Protests rock Tunis as slain opposition leader buried
Tunisian protesters clash with riot police during a demonstration near the parliament building in Tunis on Saturday. Tunisian police fired tear gas in front of parliament to disperse secular protesters demanding the dissolution of the assembly and Islamists defending the legitimacy of their rule. Zoubeir Souissi / Reuters |
Protests against Tunisia's Islamist-led government erupted Saturday as thousands thronged the streets of the capital for the funeral of an assassinated leftist opposition leader, the second such killing since February.
Demonstrators calling for the fall of the government marched on the National Assembly in central Tunis and clashed with riot police, who fired tear-gas to disperse them, an AFP correspondent said, adding that an opposition MP was injured by a blow to the head.
Mohamed Brahmi was shot dead on Thursday outside his home in a Tunis suburb, and authorities said he was killed with the same gun used in the murder of leftist politician Chokri Belaid in February.
Brahmi's coffin, draped in the red-and-white Tunisian flag, was saluted by soldiers as the cortege left from his home for El-Jellaz cemetery.
Emotions ran high as supporters of Brahmi, including family members, lifted the coffin to their shoulders before placing it on a military vehicle under armed escort.
A military helicopter flew over the capital as flags fluttered among the crowd waiting for the funeral procession along Habib Bourguiba Avenue, epicenter of the 2011 Arab Spring born in Tunisia.

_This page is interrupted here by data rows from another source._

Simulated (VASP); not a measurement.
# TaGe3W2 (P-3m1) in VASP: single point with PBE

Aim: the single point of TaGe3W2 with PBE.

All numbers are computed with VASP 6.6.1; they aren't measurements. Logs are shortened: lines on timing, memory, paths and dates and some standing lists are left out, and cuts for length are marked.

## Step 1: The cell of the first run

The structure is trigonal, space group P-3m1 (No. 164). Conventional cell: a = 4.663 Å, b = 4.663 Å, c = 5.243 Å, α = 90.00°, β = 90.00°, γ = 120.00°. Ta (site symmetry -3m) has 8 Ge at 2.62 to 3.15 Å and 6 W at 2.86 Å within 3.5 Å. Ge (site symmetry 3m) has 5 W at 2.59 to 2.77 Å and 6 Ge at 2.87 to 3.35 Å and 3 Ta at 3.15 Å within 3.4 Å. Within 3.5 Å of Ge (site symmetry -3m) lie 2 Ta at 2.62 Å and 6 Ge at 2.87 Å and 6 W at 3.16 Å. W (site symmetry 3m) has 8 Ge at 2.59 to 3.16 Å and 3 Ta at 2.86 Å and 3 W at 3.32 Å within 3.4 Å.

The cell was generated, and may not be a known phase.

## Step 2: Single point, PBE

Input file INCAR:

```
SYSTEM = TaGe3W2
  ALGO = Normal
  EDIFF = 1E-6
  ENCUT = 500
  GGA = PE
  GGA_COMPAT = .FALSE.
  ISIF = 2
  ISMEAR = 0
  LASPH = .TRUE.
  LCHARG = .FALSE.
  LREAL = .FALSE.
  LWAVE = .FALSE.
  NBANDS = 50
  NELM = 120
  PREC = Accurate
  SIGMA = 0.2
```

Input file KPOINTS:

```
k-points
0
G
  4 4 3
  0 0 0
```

Slogans vowing to "avenge" Brahmi rose from the sea of mourners.
Police deployed reinforcements for the funeral attended by some 10,000 mourners, according to official estimates. Journalists gave a higher figure of between 15,000 and 20,000.
"Allahu akbar! (God is great). There is no God but Allah, and martyrdom is his friend," mourners cried out at the cemetery.
Army chief of staff General Mohamed Salah Hamdi read the eulogy and an imam prayed. There were no representatives from the ruling Islamist Ennahda party, which the family blames for Brahmi's killing.
His widow Mbarka, who wore a headscarf, made the V-for-victory sign.
"The people want the fall of the regime," and "Ennahda terrorist gang," the crowd shouted, before falling silent for the national anthem.
The coffin was then lowered into a grave in the "martyrs'" section of the cemetery next to that of Belaid, in accordance with his wishes.
Brahmi, 58, was killed with the same weapon used to gun down Belaid, Interior Minister Lotfi Ben Jeddou said on Friday.
The state prosecutor's office said an autopsy found Brahmi had been hit by 14 bullets and authorities blamed extremists with links to al-Qaida.
His murder has stoked tensions in Tunisia, where many blame the government for failing to rein in radical Islamists accused of a wave of attacks since the regime of strongman Zine El Abidine Ben Ali was toppled in a popular uprising in 2011.